Besides the proposed framework, the other main contributions of the paper are:

- A suite of algorithms to compute (approximate) explanation rules. These algorithms are based on the fact that finding a correct rule R_C can be reduced to finding a conjunctive query Q_C whose certain answers w.r.t. the ontology are all positive instances of C.

- Experiments are conducted to evaluate the quality of the queries produced by the algorithms, in terms of how accurate they represent the behaviour of the classifier.

###General Evaluation###

This paper is a revised version of a submission that I have previously reviewed. It is concerned with the topic of eXplainable Artificial Intelligence (XAI), which has recently drawn considerable attention in AI research, and it is definitely relevant for this journal.

Overall, the paper has been considerably improved w.r.t. previous versions. I believe the results are of value and interest for the Semantic Web community. There is only one minor issue, but nevertheless important, that I described below. Once this is addressed/corrected, I would recommend the paper to be accepted for publication.

###Minor issue###

One of the strategies used to merge queries in the proposed algorithms is to compute the Query Least Common Subsumer (QLCS). The existence of such query depends on assuming that every conjunctive query (CQ) contains an atom of the form TOP(x), where TOP is the well-known constructor from DLs. However, this assumption is not entirely consistent with the definition of CQs, i.e.,

- by definition, a CQ cannot have an empty body or an atom of the form TOP(x). Note that TOP is not a concept name. Therefore, it is wrong to assume that every CQ contains such an atom. This makes, in addition, the use of the empty query as a shorthand for { | TOP(x)} not well-defined.

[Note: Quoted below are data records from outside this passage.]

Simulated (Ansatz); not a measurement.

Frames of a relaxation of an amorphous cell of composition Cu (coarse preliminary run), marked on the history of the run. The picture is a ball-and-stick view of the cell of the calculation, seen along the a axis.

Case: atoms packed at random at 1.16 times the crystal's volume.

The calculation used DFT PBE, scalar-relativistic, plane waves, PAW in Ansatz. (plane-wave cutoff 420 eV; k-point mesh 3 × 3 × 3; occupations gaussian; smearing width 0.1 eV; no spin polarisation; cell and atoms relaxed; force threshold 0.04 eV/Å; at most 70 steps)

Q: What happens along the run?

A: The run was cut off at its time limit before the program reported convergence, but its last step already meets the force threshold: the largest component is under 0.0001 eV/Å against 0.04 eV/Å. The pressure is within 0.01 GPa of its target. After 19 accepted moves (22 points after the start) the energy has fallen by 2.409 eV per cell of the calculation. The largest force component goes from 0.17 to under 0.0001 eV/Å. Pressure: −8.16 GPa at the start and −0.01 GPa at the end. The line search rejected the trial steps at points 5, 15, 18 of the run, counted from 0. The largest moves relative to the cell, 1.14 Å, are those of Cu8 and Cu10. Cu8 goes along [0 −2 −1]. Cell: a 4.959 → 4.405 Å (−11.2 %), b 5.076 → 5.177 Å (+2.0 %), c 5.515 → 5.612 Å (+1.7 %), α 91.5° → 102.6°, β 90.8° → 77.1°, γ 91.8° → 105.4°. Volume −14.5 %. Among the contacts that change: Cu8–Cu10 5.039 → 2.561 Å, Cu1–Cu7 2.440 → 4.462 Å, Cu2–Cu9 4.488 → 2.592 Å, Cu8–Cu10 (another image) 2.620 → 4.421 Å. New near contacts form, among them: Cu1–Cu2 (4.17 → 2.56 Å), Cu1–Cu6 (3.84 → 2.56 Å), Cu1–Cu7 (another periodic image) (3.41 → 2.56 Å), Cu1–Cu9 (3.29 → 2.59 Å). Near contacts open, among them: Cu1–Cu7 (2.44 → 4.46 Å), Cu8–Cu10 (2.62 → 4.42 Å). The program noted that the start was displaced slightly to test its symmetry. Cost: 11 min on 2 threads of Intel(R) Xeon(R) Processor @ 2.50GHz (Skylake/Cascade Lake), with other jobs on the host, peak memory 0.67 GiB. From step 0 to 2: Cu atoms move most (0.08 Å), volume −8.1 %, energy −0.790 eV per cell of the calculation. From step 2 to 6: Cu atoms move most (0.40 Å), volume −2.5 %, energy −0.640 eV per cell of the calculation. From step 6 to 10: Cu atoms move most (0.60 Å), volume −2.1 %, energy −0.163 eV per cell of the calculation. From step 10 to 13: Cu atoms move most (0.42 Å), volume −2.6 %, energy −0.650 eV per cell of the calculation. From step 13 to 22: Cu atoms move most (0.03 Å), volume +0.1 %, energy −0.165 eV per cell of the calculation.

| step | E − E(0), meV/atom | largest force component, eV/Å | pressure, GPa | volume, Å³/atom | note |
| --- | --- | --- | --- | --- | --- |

One way to achieve the desired effect could be to add to the TBox the GCI $TOP \sqsubseteq A$ where $A$ is a fresh concept name, and then assume that all CQs contain the atom A(x). This does not change the set of certain answers, and should not be a problem for the query subsumption partial order.

Perhaps this is what the authors meant in the first place. However, this must be carefully explained.

###Some typos###
- p.4, l.38: ...expressivity of a *knowledge base* (instead of $\mathcal{K}$).
- p.7, l.8: ... is *the* main strength...
- p.10, l.16: please, mind the calligraphy used in $$.
- p.11, l.41: there should be space after the comma in *D,C*.
- , l.44: ...knowledge *base*...
- p.12, l.23: ...but only *by* a set...
- p.17, l.33: remove space before the comma at * Alg.1 , and...*
- , l.34: a missing comma after $a_1$.

Review #2
Anonymous submitted on 17/Apr/2023
Minor Revision
Review Comment:

The paper presents a framework for extracting global rule-based explanations of black-box classifiers. Rules simulate, in a possibly understandable way, the behavior of the the back-box classifier.
Section 1 introduces the motivation of the approach, discusses related work, and indicates the contributions of the paper.

Section 2 presents the background definitions: Description Logics and Knowledge Bases, Conjunctive Queries, graph based representations, classifiers.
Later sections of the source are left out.